Wednesday, September 23, 2009

Book Review Musings: The Help by Kathryn Stockett



Be prepared to meet three unforgettable women:

Twenty-two-year-old Skeeter has just returned home after graduating from Ole Miss. She may have a degree, but it is 1962, Mississippi, and her mother will not be happy till Skeeter has a ring on her finger. Skeeter would normally find solace with her beloved maid Constantine, the woman who raised her, but Constantine has disappeared and no one will tell Skeeter where she has gone.

Aibileen is a black maid, a wise, regal woman raising her seventeenth white child. Something has shifted inside her after the loss of her own son, who died while his bosses looked the other way. She is devoted to the little girl she looks after, though she knows both their hearts may be broken.

Minny, Aibileen’s best friend, is short, fat, and perhaps the sassiest woman in Mississippi. She can cook like nobody’s business, but she can’t mind her tongue, so she’s lost yet another job. Minny finally finds a position working for someone too new to town to know her reputation. But her new boss has secrets of her own.

Seemingly as different from one another as can be, these women will nonetheless come together for a clandestine project that will put them all at risk. And why? Because they are suffocating within the lines that define their town and their times. And sometimes lines are made to be crossed.

In pitch-perfect voices, Kathryn Stockett creates three extraordinary women whose determination to start a movement of their own forever changes a town, and the way women—mothers, daughters, caregivers, friends—view one another. A deeply moving novel filled with poignancy, humor, and hope, The Help is a timeless and universal story about the lines we abide by, and the ones we don’t.


This is without a doubt one of my favorite books of the year. It didn't take long for the book to grab me and once it did, it didn't let go. It ended up being one of those novels you want to read constantly yet also want to read as slowly as possible so that it doesn't end.

I'm not sure where to start because there is so much about this novel that I adored. First, the characters were amazing. So well written that I felt as if I now know them personally. They literally came alive for me. The details and richness that Kathryn Stockett gave them made them some of my all time favorite literary characters.

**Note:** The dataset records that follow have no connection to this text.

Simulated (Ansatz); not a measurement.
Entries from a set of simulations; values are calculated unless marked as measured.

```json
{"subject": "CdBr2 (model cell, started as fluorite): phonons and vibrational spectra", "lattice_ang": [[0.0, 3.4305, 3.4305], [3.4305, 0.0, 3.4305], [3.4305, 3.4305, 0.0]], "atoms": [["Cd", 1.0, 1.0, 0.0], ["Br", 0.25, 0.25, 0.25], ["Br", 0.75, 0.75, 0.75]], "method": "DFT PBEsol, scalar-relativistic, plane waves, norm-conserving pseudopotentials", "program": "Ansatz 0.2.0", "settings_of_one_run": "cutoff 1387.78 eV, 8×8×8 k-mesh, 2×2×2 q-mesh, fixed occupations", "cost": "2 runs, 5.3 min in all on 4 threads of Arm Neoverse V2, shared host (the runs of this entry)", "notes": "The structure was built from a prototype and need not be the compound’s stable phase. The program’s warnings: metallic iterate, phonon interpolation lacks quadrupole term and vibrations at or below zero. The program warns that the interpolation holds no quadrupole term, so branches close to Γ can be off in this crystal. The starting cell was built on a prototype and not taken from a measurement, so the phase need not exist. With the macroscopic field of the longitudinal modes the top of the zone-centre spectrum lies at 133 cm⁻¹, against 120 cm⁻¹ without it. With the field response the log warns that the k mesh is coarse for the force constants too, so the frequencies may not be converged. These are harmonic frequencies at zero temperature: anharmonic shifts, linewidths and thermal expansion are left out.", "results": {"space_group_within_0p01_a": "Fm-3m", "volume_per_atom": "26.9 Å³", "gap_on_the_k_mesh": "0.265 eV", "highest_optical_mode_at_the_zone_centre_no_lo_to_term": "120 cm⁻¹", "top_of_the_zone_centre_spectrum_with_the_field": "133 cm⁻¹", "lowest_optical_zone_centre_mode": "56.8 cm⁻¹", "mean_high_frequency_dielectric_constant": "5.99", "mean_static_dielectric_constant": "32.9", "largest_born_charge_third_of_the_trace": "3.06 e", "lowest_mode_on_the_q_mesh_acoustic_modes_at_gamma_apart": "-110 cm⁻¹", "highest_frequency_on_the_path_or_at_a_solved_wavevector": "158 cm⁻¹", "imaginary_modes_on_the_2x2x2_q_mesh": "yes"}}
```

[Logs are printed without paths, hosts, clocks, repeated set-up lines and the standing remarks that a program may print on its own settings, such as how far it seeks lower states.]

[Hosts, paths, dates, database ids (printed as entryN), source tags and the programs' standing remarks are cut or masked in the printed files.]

The time and place were wonderfully written, made real through the wonderful writing. I felt like the novel really made the civil rights movement and Jackson, Mississippi come alive. They were in many ways their own characters in this novel. The novels shows the full spectrum of relationships in that time, particularly as they were impacted by racism and sexism. There was hate, ignorance and ugliness swirling right in with the love and attachment of the time/situation.

The story felt so real to me and truly touched something deep inside me. It embarrassed me to read the blatant ignorance shown in the book and that same embarrassment made me think long and hard about the impact of race on relationships, today and in the 1960's.

I adored the writing style chosen by Kathryn Stockett. The realism of the language and the style she chose really made the book come alive and the characters jump off the page. 

The novel is ultimately the story of a white woman writing true accounts of black maids which gives the reader picture of life in that place and time ... through their stories and their experiences. The depth of the stories told in this book is amazing. They may appear to be one thing on the surface but are often so much more in the end.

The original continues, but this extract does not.